1. Men and women are equal in folly.

The first larger perspective would be to remind ourselves that all women and all men, all husbands and all wives, are fallen and sinful and selfish and foolish. And where these things are not being put to death by the Spirit, men are fools and women are fools (Romans 8:13). And I think it’s accurate and helpful to be reminded that men and women are equally sinful, equally corrupt, equally prone to selfishness and foolishness.

“Our identity is in being the blood-bought, universe-inheriting children of God.”

Now, to be sure, there are different ways that manhood expresses its sinfulness. I mean, a person should give a good deal of thought to why it is that 93 percent of all incarcerated people in America are men. Let that sink in: 156,000 compared to 11,000. That has something to do, not with greater levels of sinfulness, but with greater levels of peculiar, manlike sinfulness, which somebody should really think hard about. And there are different ways that womanhood expresses its sinfulness.

But selfishness and foolishness are no respecters of sexuality, which means that this woman’s question is not unusual. This is an everyday struggle, I dare say — at times, in every marriage: a husband who does not seek or welcome or concede to his wife’s wisdom, like a fool; a wife who will not heed her husband’s wise counsel about some of her ways, like a fool.

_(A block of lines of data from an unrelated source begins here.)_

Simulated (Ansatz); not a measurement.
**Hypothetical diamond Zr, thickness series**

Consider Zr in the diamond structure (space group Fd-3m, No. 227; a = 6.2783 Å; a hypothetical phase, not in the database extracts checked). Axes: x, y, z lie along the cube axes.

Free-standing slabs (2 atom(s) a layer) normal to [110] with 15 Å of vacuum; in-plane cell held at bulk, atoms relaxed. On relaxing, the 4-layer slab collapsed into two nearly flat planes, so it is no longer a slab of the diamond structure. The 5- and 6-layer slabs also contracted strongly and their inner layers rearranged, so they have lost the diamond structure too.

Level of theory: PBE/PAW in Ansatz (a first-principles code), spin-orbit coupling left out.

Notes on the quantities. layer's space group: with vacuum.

2. Scripture calls everyone to humility, servanthood, and submission.

The second larger perspective in which the question needs to be framed is the breadth and depth of the biblical teaching on submission. The Bible portrays godly children as submissive to parents (Ephesians 6:1; Colossians 3:20), godly citizens as submissive to government (Romans 13:1; Titus 3:1; 1 Peter 2:13), godly church members as submissive to their leaders (Hebrews 13:17), godly slaves as submissive to their masters (Ephesians 6:5; Colossians 3:22; 1 Peter 2:18), godly wives as submissive to their husbands (Ephesians 5:22–24; Colossians 3:18; 1 Peter 3:1).

And lest we think that’s the extent of it — like “We’ve got to figure out every role, and how everybody does the dance in these roles” — Jesus said, “Whoever would be great among you must be your servant” (Matthew 20:26). Whoever would be great must be the servant of everyone. Okay, go add that to the submission mix. And he said,

Bless those who curse you, pray for those who abuse you. To one who strikes you on the cheek, offer the other also, and from one who takes away your cloak do not withhold your tunic either. (Luke 6:28–29)

And Paul said, “In humility count others more significant than yourselves. Let each of you look not only to his own interests, but also to the interests of others” (Philippians 2:3–4).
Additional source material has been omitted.